Starting late last year, things started to shift again. Agassi married former tennis star Steffi Graf, and they welcomed a son, Jaden Gil, in October.

Last month, Agassi pulled out of the Australian Open at the last minute after reaggravating his old wrist injury in an exhibition warmup against Pete Sampras.

Agassi was vying to become the first man since Roy Emerson to win the Australian Open in three straight years, but the injury concerned him.

"I'm worried about the state of it and what it might mean," Agassi said at the time. "The pain was bad and fairly familiar."

Soon thereafter, Agassi parted ways with Gilbert.

Agassi adjusted. To fatherhood. To rehabilitation. To tennis without Gilbert.

"I'm going to work hard at making the last years that I have, how ever many they may be, the best," he said. "I believe I still have a lot of great tennis ahead of me, certainly a lot of great memories still ahead of me on the tennis court."

The first step was rehab. His doctor, hand specialist Leonard Gordon, described the problem as a "hyperextension injury with swelling in the tendons at the back of the wrist."

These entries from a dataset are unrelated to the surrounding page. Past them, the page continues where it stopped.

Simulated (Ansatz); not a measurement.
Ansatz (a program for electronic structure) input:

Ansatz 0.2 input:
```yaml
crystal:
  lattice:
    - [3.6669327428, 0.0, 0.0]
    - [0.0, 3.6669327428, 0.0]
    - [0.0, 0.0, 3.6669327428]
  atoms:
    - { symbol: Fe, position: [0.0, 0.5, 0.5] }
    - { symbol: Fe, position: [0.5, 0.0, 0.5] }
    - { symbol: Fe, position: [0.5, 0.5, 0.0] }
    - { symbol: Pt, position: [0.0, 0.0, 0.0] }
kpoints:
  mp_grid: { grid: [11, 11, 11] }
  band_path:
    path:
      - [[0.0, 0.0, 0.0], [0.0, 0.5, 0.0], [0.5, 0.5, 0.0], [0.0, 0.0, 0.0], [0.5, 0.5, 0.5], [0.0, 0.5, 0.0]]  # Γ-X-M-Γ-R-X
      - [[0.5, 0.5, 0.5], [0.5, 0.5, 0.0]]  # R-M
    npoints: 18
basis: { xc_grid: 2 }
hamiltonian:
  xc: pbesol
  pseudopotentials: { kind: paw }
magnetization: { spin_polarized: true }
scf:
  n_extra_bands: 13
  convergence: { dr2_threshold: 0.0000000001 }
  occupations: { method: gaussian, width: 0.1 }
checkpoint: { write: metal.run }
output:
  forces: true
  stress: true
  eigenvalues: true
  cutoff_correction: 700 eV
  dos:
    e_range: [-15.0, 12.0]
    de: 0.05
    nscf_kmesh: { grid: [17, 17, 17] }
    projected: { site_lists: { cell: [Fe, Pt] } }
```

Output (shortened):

Gordon only recently cleared Agassi to play in the tournament, after he displayed a full range of motion in the wrist.

Agassi's next move was to replace Gilbert, his close friend. The split was amicable.

"It's been eight incredible years, and neither one of us wants to run the risk of our coach-student relationship becoming stale," Agassi said.

Cahill parted with the current No. 1 player, Lleyton Hewitt, in December. Hewitt is seeded first in the Siebel Open, played at the Compaq Center in San Jose.

"We just sort of came to an end. Darren let me know he was resigning and I didn't have a problem with that," Hewitt explained. "I felt like we've had a great partnership over the last three or four years that we've been together."

Agassi is seeded second in the tournament. He and Hewitt are in separate brackets, meaning the two can only meet in the final. Defending champion Greg Rusedski, who beat Agassi in the final last year, also is scheduled to play this week.

Above all else, Agassi gives his new family credit for keeping him grounded.

"Anybody who is a parent knows what a treasure it is. It's a miracle every day," he said. "It's like Christmas every day - the perspective and the clarity and the way you see the priorities in your life."